Trigger Parallel Jobs and define Invocation ID in a Sequence

Post questions here relative to DataStage Enterprise/PX Edition for such areas as Parallel job design, Parallel datasets, BuildOps, Wrappers, etc.

Moderators: chulett, rschirm, roy

Post Reply
Daddy Doma
Premium Member
Premium Member
Posts: 62
Joined: Tue Jun 14, 2005 7:17 pm
Location: Australia
Contact:

Trigger Parallel Jobs and define Invocation ID in a Sequence

Post by Daddy Doma »

Hi Guys,

(My question is similar to an existing thread on this forum (viewtopic.php?t=106299) but I didn't want to hijack that discussion.)

I am trying to get jobs to run in parallel in a sequence:

Code: Select all

                     |--> Job_Activity_2 --> Job_Activity_5a ---|
                     |                                          |
Job_Activity_1 ---------> Job_Activity_3 --> Job_Activity_5b -----> Sequencer (All) --> Report_Status
                     |                                          |
                     |--> Job_Activity_4 --> Job_Activity_5c ---|

When Job_Activity_1 is finished, jobs 2, 3 and 4 need to be run. There are no dependencies between these, so I would like to get them happening at the same time instead of sequentially. How?

I tried specifying multiple triggers from Job_Activity_1 that all use the same condition. In theory, the next three jobs should all fire at the same time. But according to the log in Director, they are occurring one after the other.

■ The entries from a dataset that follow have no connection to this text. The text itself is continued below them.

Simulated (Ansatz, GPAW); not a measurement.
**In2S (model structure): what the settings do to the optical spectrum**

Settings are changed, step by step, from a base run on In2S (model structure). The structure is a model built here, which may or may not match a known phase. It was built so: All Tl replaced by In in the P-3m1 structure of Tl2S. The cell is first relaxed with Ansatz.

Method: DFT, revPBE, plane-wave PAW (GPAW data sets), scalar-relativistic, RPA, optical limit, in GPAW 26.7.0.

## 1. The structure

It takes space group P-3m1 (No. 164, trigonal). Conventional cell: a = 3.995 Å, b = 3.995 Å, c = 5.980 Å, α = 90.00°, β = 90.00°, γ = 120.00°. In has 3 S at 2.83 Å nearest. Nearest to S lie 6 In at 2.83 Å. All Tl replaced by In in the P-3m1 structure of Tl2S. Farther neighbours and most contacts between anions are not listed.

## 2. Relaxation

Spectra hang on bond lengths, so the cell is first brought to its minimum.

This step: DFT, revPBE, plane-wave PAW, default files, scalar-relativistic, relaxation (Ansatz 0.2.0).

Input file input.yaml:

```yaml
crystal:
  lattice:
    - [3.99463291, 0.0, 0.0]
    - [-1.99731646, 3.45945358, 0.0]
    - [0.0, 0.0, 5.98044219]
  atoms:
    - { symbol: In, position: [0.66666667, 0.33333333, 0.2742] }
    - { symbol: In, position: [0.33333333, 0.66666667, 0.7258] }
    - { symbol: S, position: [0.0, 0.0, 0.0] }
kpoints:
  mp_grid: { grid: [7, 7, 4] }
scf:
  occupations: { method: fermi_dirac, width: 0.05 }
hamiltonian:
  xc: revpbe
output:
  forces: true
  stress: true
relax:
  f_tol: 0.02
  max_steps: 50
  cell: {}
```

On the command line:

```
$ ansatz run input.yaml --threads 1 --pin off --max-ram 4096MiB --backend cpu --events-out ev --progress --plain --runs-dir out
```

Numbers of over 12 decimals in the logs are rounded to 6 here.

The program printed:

I also tried inserting a Branch stage with one output link from Job_Activity_1 splitting into output links for jobs 2, 3 and 4, to no avail.

Invocation ID

The other issue is that as Job_Activity_2, 3 and 4 finish, they all use the multi-instance Job_Activity_5 (designed using Runtime Column Propogation). I'd like to use an Invocation ID to distinguish between the different runnings of Job_Activity_5. How can I pass the invocation id to Job_Activity_5 within a sequence?

Regards,

Zac.
When you know that you are destined for greatness by virtue of your mutant heritage it is difficult to apply yourself to normal life. Why waste the effort when you know that your potential is so tremendous?
kumar_s
Charter Member
Charter Member
Posts: 5245
Joined: Thu Jun 16, 2005 11:00 pm

Post by kumar_s »

If the Invocation Is is not determined at runtime, you and pre determine the values and pass it as hardcoded or as parameter.
And what makes you to assert that Job_Activity_2,3 and 4 runs one after other. You may find an entry with JobControl (DSWaitForJob) with Job1+2+3. The other logs will show you the detail information of each job. After all the information are stored in a sequential manner. You may find the time of execution of each job with overlaping limit.
Impossible doesn't mean 'it is not possible' actually means... 'NOBODY HAS DONE IT SO FAR'
chulett
Charter Member
Charter Member
Posts: 43085
Joined: Tue Nov 12, 2002 4:34 pm
Location: Denver, CO

Re: Trigger Parallel Jobs and define Invocation ID in a Sequ

Post by chulett »

Daddy Doma wrote:I tried specifying multiple triggers from Job_Activity_1 that all use the same condition. In theory, the next three jobs should all fire at the same time. But according to the log in Director, they are occurring one after the other.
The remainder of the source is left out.